Some cynic has said that "the last infirmity of noble minds" is theology. Certainly, to judge from Robert Lowe's contributions to the Atlas, he, in the years 1844–45, gave no inconsiderable amount of thought to that remarkable religious revival in England, generally known under the name of "Puseyism." As an antidote to the sacerdotal doctrines of Newman, Pusey, and Keble, whom he appears to have equally detested, we find him expatiating, week after week, on the theological and philosophical excellencies of Dr. Arnold of Rugby.[6] Like many Liberal Churchmen of half-a-century ago he failed to realise that the amazing development of modern physical science would shatter any creed raised on a quasi-rationalistic basis, like that of the so-called "Broad Church." It is therefore not to be wondered at that he failed to foresee that the Church of England would owe its enormously enhanced position in the present day more to the teaching and example of Pusey than to that of any other man of our age; whereas the influence of Dr. Arnold, who was not only an equally excellent man, but from his own standpoint as true a Christian and as firm a Churchman, has all but entirely passed away. It would be amusing, but perhaps not edifying, to quote some of the comments Lowe indulged in on the leading "sacerdotalists" whose baneful influence he could trace in the public conduct of the three dominant Bishops then in Australasia—Broughton,[7] Selwyn, and Nixon.

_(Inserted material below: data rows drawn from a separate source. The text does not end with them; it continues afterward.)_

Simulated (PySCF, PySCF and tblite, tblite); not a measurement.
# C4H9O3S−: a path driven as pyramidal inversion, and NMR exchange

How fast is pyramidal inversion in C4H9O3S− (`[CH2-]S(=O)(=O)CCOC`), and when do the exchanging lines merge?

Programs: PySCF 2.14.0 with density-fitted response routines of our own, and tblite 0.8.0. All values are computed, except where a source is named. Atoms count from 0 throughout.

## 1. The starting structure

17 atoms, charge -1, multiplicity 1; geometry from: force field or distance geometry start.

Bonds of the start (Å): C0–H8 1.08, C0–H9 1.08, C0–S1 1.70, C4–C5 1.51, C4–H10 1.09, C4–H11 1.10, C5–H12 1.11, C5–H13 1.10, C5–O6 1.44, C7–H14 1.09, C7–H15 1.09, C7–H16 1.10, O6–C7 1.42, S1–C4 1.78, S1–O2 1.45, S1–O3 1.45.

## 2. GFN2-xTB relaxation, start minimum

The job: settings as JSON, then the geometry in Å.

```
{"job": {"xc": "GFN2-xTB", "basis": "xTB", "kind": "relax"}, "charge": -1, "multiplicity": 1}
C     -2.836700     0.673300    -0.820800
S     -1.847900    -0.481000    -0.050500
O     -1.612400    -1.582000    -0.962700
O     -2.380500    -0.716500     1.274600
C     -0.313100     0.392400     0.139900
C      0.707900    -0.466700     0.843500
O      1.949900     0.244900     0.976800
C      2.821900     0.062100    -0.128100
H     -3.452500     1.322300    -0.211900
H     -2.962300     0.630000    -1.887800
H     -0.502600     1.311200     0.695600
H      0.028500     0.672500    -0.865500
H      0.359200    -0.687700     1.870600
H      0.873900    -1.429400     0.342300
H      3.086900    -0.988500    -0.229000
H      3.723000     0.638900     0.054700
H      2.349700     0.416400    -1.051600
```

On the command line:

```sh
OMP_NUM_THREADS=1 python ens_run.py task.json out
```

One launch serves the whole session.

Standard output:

But I cannot refrain from pointing out that Robert Lowe, by these "liberal expositions," appears to have made a notable "convert" in the person of Sir James Martin, the late Chief-Justice of New South Wales, who was then on the literary staff of the Atlas. He it is of whom Mr. Froude gives such a flattering picture in Oceana, declaring that "if Sir James Martin had been Chief-Justice of England he would have passed as one of the most distinguished occupants of that high position." Sir James was by birth an Irishman, and baptized a Roman Catholic, but, from his intimate connection with the Atlas, he seems to have imbibed some of his early leader's freedom of theological speculation, for he lived all his later life outside the pale of that Church, steadily refusing to be reconciled with it even in his last hours. He was buried some two years ago in Sydney, by Dr. Barry, the present Primate of Australia, with the rites of the Anglican Church, though I am not aware that he was ever formally received into that communion.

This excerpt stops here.